Twice Cooked Artichoke Hearts, who knew you had to cook sh!t twice?
I’ve been trying to recreate a crunchy artichoke heart that I had a long time ago for a while now, and through many trials and tribulations, mistakes and frustration I think I’ve gotten it figured out.
The artichoke heart is the often forgotten and discarded center of the artichoke, most people like to chew on the fleshy leaves and the meat at the bottom, maybe dipping it into a butter/garlic sauce. For this experiment though I dont care about the leaves and am going straight for that heart.
- Artichokes, Baby Preferably
- Sauce of your choice, Honey Mustard, or a Aioli both work really well.
- Optional: Lemon Zest/Chopped Onion/Chives for garnish.
I will be putting things in italics throughout this post to descibe how to make the fancier version from the full-head artichoke.
The first time I tried this I used the big artichokes not knowing any better, I quickly thought to myself “Damn this sh!t is expensive, not going to be making this alot”.
Enter the baby artichoke. At about $2 a pound, these are the cost effective, more reasonable, and much less “fleshy leaf” wasting cousins of the full blown artichoke.
Now then, lets prepare the chokes.
First things first, you want to slice the top of the choke clean off, getting rid of a good amount of those pointy dangerous spikes on top of the leaves.
Rip off the leaves and discard them until you get to some nice light-yellowish leaves.
Next up you want to use a knife to kind of shave the bottom of the choke.
Leaving you with something like this.
Now you want to use a knife to cut each one in half, and scrape the fuzzy sh!t out of the middle and remove those tough leaves in the center.
You should end up with some little artichoke halves looking like this.

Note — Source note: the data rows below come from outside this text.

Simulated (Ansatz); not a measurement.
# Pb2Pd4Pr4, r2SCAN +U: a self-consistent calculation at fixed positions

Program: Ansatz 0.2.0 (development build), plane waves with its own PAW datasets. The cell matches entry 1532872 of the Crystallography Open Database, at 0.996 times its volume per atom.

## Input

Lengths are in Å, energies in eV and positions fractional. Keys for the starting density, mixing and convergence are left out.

This picture is a mistake I made my first go around with the larger choke. With the larger choke you DO NOT WANT to cut the stem off, the stem is part of the heart, try to shave it so it includes it and dont cut it off like I did. This isnt really possible on baby artichokes, if you’re going for the fancy version using bigger artichokes leave the stem on
If you look at the makeup of an artichoke what we are after is the heart. You can see the green outer leaves need to be discarded, the hairy choke part needs to be cut out, and the green “tough” part of the stem needs to be shaved down but you can see how the heart of the choke extends throughout the actual stem. That white area of the stem is awesome tasting so shave it down but leave it on.
There is much talk about soaking the chokes in a lemon/water solution to keep them from browning because they will start to brown almost immediately. I’ve found it unnecessary as its only a visual thing while cooking, by the time you cook the chokes it no longer matters.
Now then…i’ve tried this many many many ways.
Battered and fried
Steam them first for about 3-5 minutes, then fry them (350-ish) until they get that brown color you’re looking for.
If you prepare the little baby artichokes the leaves will spiral out a bit, dont worry about it. Serve with some honey mustard and you’re golden.
Or if you went the full blown artichoke method, including the stem, serve it with some Aioli with some chopped green onion on top for garnish. Lemon zest works very well.